The UI has 7 tabs with a handful of configuration options on each. Interface options were clearly labeled, readily understandable in most cases without any additional reading. If you need more help, just click on the Help button provided on each configuration screen. There were a few minor bugs in the interface, but none that I couldn't immediately figure out.
The firewall comes with four defining Protection Levels carried over from the product's BlackICE origins: Paranoid, to block all unsolicited inbound traffic; Nervous, to block most unsolicited inbound traffic; Cautious, to block some unsolicited inbound traffic; and Trusting, which allows all inbound traffic.
The default setting is Nervous. It allows Internet and Windows NetBIOS sharing by default, but disabling each setting is as easy as removing the check mark. You can configure visual and audio indications for blocked traffic as well as get a visual indication when the service is stopped.
All host-based firewalls are subject to unauthorized stops in the firewall service. Typically, this is done accidentally by any user with administrative permissions and privileges or maliciously by a buffer overflow or executed malware program. Proventia Desktop protects itself from both: It prevents unauthorized changes to agent files and service shutdowns, asking for a password before the agent can be reconfigured or disabled. Additionally, the administrator can choose for all network traffic, inbound and outbound, to be blocked if the agent is stopped (i.e. fail secure).
The firewall's exception rules are standard. You can block by port or all ports, IP protocol number (UDP, TCP, etc.), IP address, or traffic direction (inbound, outbound, or both), and you can choose to accept or reject particular traffic. One interesting twist is the ability to set the future duration of the rule by hour, day, month, or forever, which is the default.
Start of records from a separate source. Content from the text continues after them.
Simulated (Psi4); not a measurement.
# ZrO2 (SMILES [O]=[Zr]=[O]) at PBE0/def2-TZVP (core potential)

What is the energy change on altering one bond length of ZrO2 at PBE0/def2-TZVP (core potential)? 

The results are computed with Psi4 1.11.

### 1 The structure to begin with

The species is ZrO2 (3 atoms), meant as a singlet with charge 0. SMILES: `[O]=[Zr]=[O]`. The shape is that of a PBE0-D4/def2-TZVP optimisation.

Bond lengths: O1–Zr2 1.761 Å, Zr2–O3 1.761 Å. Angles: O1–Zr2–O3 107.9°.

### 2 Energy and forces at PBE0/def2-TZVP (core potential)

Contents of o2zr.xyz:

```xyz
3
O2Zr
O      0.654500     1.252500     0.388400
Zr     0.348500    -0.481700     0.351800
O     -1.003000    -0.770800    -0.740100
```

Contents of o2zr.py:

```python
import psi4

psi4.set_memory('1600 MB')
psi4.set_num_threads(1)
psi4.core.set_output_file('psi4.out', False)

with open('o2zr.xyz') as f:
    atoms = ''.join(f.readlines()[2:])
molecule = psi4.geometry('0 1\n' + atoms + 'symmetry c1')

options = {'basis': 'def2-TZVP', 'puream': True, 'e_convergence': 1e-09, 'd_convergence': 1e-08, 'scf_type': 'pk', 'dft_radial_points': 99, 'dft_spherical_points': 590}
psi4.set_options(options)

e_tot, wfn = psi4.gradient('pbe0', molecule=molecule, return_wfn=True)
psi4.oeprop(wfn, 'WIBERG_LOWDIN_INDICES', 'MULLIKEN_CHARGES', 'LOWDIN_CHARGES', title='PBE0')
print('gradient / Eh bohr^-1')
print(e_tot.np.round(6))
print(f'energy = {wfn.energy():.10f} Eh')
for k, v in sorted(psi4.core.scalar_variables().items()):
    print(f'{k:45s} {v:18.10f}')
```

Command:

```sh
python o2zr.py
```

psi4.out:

You should enable outbound Application Control, which is not turned on by default. You can choose the default behavior -- let it connect, prompt before allowing, prevent connection, or terminate application -- to implement when an unknown or modified application attempts to connect to the network. These same options are used in defining firewall rules, and you may define additional known applications along with the assigned behavior.